His hapless streak was far from over. In July 1933, while Stewart was out of prison awaiting an appeal, he was shot and killed by a deputy sheriff who had come to arrest one of Stewart’s employees. The details of the scuffle were murky, and a rumor even circulated that Gibson’s relatives had commissioned the deputy sheriff to put the hit on Stewart.
Blood Is Thicker Than Water—But Chicken Is Thicker Than Blood
As for the future king of KFC: The shootout hardly even left a stain on his résumé (which could partially be due to the fact that newspapers identified him as “H.D. Saunders” or “H.C. Saunders” in reports of the incident). The charges against him and Shelbourne were dropped, and Sanders returned to his Shell station, where he soon established his first eatery.
His entanglement with the Stewart family didn’t end there, though. Stewart’s daughter, Ona May, married a brother of Claudia Price, who would become Sanders’s second wife in 1949. Price had started out waitressing for Sanders and eventually graduated to managing his second Sanders Court—a restaurant and motel—in Asheville, North Carolina.

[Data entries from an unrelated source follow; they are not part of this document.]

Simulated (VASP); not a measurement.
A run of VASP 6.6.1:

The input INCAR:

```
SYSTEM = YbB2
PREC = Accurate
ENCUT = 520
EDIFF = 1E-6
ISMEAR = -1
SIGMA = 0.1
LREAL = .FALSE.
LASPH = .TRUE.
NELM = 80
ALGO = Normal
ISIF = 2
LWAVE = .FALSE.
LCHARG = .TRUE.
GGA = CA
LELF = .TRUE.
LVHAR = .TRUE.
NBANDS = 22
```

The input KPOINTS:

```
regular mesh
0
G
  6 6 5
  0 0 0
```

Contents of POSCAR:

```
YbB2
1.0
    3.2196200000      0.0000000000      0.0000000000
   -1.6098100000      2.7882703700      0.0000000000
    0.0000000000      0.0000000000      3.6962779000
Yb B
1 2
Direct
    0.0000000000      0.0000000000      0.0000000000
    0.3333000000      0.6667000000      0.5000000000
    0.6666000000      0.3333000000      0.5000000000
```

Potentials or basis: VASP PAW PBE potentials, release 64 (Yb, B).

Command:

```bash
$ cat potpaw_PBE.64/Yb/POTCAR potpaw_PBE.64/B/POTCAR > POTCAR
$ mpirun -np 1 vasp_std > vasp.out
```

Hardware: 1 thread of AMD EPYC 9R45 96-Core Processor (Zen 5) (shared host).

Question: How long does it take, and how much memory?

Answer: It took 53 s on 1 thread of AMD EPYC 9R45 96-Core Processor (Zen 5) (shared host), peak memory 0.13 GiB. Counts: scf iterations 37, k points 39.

Ona May would follow a similar trajectory: Sanders hired her as a waitress and later entrusted her with the management of his original Sanders Court in Corbin during and after World War II. She left briefly to run her own restaurant downtown, but soon returned to the Colonel’s orbit to co-own one of his spots in Lexington, Kentucky.
“I always knew I could count on him,” she said, according to Pearce’s The Colonel. After all, he had always been a real straight shooter.